Coming Back to the Story

Lisa Cownie returns to Connect with decades of media experience and a clear belief in the people behind Southern Minnesota business.
Lisa Cownie

Lisa Cownie is used to being the one asking the questions.

For much of her career, that has been the work: listening carefully, pulling out the story, and helping people understand not just what happened, but why it matters. Now, as Connect Business Magazine returns in a fully digital format, Cownie is stepping back into a familiar role with a publication she helped shape for years.

This time, she returns as contributing editor.

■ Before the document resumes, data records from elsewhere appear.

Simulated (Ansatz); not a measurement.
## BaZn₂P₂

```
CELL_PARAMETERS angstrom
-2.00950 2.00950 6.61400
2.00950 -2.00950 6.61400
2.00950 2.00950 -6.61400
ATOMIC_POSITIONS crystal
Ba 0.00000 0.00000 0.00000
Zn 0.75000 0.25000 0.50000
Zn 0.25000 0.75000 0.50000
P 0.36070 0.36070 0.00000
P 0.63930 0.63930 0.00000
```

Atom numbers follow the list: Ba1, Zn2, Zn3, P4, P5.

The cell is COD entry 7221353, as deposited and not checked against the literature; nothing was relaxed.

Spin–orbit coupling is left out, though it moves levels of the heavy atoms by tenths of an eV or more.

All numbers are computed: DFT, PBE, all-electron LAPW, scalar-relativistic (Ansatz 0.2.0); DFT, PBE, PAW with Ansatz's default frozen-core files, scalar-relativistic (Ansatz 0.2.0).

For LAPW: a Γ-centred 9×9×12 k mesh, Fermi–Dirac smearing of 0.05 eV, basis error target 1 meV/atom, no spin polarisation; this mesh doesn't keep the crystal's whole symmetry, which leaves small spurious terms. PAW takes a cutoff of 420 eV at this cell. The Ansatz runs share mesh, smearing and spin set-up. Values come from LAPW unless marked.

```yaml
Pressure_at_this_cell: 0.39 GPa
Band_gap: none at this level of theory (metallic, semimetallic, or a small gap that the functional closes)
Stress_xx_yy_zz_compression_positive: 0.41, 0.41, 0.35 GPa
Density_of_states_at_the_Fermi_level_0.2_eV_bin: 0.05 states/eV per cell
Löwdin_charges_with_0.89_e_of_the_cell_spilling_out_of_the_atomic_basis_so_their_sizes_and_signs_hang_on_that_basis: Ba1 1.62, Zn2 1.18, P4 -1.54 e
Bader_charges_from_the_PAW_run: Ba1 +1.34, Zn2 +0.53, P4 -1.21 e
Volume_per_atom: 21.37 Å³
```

For Cownie, the role is less about coming back to something old and more about continuing work she has always cared about: telling the fuller stories of the people, businesses, and organizations shaping Southern Minnesota.

“To me, business stories at the heart of them are people stories,” Cownie said.

That belief has guided much of her work.

Cownie grew up in a small town in Missouri with a population of about 300. From a young age, she knew she wanted to work in media. She loved writing, watched the local news, and saw a future for herself in storytelling.

“I think from, like, age 14 on, I always knew what I wanted to do,” she said.

She attended what was then Northeast Missouri State University, now Truman State University, where she earned a degree in communication. While in college, she worked in radio and built early broadcasting experience from the ground up.

“I won a teen disc jockey contest,” she said.

That experience helped lead to her first television job in Quincy, Illinois, where she worked as what was known as a “one-man band.” She shot video, reported, edited, found stories, and handled the work herself.

“It sounds probably miserable to people, but I learned so much because I had to be the photographer, the reporter, the editor, find my own news stories,” she said.

Her career would eventually take her around the country. After marrying her husband, who served in the Coast Guard, Cownie moved often, reinventing her career along the way. She worked in the San Francisco area as a business reporter for a cable station, did freelance writing in the political world while living in Virginia, taught writing in Hawaii, and continued building a broad communications background through each move.

Those experiences, she said, helped round her out.

Eventually, Cownie and her family returned to Mankato. She had briefly worked at KEYC News 12 in 1990 after college, and when the family decided to settle down and raise their children, Mankato felt like the right place.

She moved back in 2008 and returned to KEYC, where longtime general manager Denny Wahlstrom remembered her from her earlier time at the station and welcomed her back. Cownie would go on to spend more than 18 years with KEYC, including as anchor of KEYC News 12 This Morning and creator and host of the lifestyle show Kato Living.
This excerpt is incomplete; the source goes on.